Allocation - groupby

I’m attempting to create a function groupby(f, itr) that returns a dictionary whose keys are the results of applying f to the elements of itr, and the values are some collection of the elements themselves. Similar to Mathematica’s GroupBy. Example, groupby(iseven, 1:5) --> Dict(true=>(2, 4), false =>(1, 3, 5)). The type of the values doesn’t need to be a tuple if there’s a better alternative.

This is partly because I need it, and partly because I’m learning Julia. So, both answers that explain the performance considerations, and answers that tell me “hey, there’s this built-in, you don’t need to do anything” are appreciated.

In my use case, the collection is a very long collection of small items, which only appear uniquely a low number of times. Overall, it takes a good amount of memory. So, the resulting dictionary would be long, and the values are each short and don’t take more than a few bytes, and ideally I wouldn’t be using up 10 times the space for intermediate calculations.

I’m thinking of creating a dictionary d, looping over itr, if the key doesn’t exist create it, and then append the value to the collection in d[key].

Now, what’s the best type for the values of the dict?

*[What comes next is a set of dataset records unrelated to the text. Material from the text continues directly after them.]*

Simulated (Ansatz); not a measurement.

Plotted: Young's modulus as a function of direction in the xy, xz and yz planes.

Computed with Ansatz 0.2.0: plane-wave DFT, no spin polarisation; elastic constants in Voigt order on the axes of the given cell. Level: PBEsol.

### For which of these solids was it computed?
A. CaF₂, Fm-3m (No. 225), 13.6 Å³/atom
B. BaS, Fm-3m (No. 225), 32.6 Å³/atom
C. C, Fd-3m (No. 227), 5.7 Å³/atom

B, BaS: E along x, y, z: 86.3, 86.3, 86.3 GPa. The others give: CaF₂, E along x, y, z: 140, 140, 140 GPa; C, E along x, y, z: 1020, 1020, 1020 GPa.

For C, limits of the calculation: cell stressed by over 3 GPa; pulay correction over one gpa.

  • Vector seems like a bad idea, because it seems to have a lot of memory overhead for small lists.
  • Tuple or some other immutable thing like StaticArrays.SVector only seem to take up the space needed. But, is there any con if they happen to get long-ish? Furthermore, I think I would have to reallocate every time I push, because even though they are immutable, they are inside a mutable(?); and they need to grow. Also, does the garbage collector have to keep track of every tuple that I create and destroy, and wouldn’t that be a huge performance overhead? Also, the fact that they change type every time I push a new value, does it mean there’s extra overhead on some dict header keeping track of all the different types?
  • Tuple but with predefined size. Say I could guarantee that there will be no more than n elements in each bin, and don’t mind raising an error eventually. I could find a value that represents “nothing here yet”, or make them tuples of Union{T, Void} or something (overhead), and only in the end trim those away. This seems ugly, and it also wouldn’t avoid reallocating since they are immutables that can’t be changed in place (?reinterpret?/?compiler optimizations?). In that case, StaticArrays.MVector is mutable but it doesn’t seem to have that much overhead. I wonder if it makes a difference for the garbage collector whether they are mutables or immutables given that they live in the heap anyway.

Thanks!

Vector is going to be by far the easiest approach of the ones you’ve listed (and, I suspect, the best). The problem with any Tuple type is that the length of the tuple is part of its type, so if you have varying-length tuples, then your dictionary will have to have a non-concrete element type, which will probably undo any performance or memory savings you hope to gain. Your idea of a fixed-sized MVector of Union{T, Void} is possible (and may perform better on v0.7 than v0.6), but will be a) complicated b) hard to explain and c) probably not even more efficient, since you’re paying the memory overhead to store the maximum number of elements of each tuple rather than just the couple of extra fields that a Vector needs.

I would recommend:

  • Just use a Dict{OutputType, Vector{InputType}} and use regular push!() operations (exactly as you suggested)
  • If you find that this isn’t fast enough, post a concrete reproducible example here. There are a lot of people on this forum that love speeding up Julia code, but they generally can’t help you unless you can provide a concrete example of something that isn’t fast enough.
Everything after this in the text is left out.